Paul
Goble
Staunton, May 6 – Many widely
accepted notions are not true, Oleg Kizim says; but three myths first about the
Putin regime, second about the Russian opposition, and the third about the
supposed all-powerful nature of Kremlin propaganda are not only wrong but get
in the way of understanding what is happening in Russia today.
The first myth is that “the
opposition dreams about a revolution” while the Putin regime wants quiet and
stability above all else, the Russian commentator says. “In reality, everything
is exactly the opposite: the powers dream about a revolution” begun by the
opposition that they can then crush (publizist.ru/blogs/107559/24870/-).
“Best of all” for those in power
would be “a revolution with barricades, burned out cars, broken windows,
Molotov cocktails, hanged policemen and young people in masks. That would be
ideal,” Kizim says. Such an event could
be used on television to show that “the opposition is chaos and anarchy which
only the Kremlin power can save the country from.”
According to the commentator, “a
revolution is the dream of all today’s chekists: how many promotions, orders
and money they will get from its suppression! How many careers they will be
able to make!” Consequently, all these
people in power were disappointed with what happened on Saturday.

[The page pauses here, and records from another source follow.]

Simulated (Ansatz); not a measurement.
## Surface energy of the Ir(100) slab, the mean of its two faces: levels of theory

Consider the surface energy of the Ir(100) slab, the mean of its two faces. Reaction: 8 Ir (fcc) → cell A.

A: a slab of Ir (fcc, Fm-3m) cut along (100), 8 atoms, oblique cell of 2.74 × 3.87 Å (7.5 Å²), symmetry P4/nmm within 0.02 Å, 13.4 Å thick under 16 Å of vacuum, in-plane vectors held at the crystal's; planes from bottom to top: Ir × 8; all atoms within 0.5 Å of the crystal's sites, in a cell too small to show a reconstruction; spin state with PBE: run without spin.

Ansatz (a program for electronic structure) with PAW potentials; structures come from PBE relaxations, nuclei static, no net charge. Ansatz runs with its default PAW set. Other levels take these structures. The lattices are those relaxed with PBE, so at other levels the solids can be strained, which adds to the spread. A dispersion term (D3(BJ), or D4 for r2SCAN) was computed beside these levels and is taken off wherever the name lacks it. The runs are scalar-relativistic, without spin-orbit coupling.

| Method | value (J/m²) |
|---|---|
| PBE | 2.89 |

“Dozens of meetings across the
country – and not a single broken window. Not one burned out car. Not one storming
of a barracks and the handing out of guns. All exceptionally peaceful and
within the law.” Consequently, the authorities tried provocations with so-called
“Cossacks,” but that too backfired: to the outrageousness of the powers, demonstrators
acted with restraint.
The second myth, Kizim says, is that
“the opposition is made up of Russophobes while the authorities are patriots.”
Nonsense. “Nowhere are there so many committed Russophobes as in power. They
consider that the people are stupid and dark,” that they can’t be trusted with
anything even the election of a mayor, and that any criticism by them must be
stomped out.
“In fact, criticism is a feedback
loop. It is a cry for help,” Kizim continues. To blame those who are responding
to what is going on them is utterly stupid. Criticism should direct attention
to what needs to be corrected. “An individual who honestly tells you about our
[problems] is your friend and not an enemy.”
And the third myth is about “the
unbelievable successes of domestic propaganda.”
One would think from what some say that “Russian propagandists are so
smart and inventive that they control the minds of all Russians. Again, this is
not true. There is no more witless propaganda than in Russia,” and consequently
people are driven to use the Internet.
Those who watch official television
are “mostly pensioners and homemakers, that is, those who do not make politics
in the country.” And official attempts to control the Internet as with Telegram
are “a sign of [their] weakness and not their strength. “Controlling the press is already
insufficient; censorship already doesn’t help.”
Any successes Russian propaganda has
had, Kizim says, are the product of the amount of money the regime spends on it
and not its cleverness or inventiveness. “In honest and open competition, the
present ‘sharks of the pro-power pen’ would be beaten to a pulp just as happened
with the false Soviet singers about ‘the party and personally.’”
Recognizing these three myths as the
falsehoods they are, the Russian commentator suggests, will not only dispel them
but also have the effect of dispelling the larger myth of the enormous support
the regime supposedly has and thus call attention to the real situation which
is in that case as well just the reverse.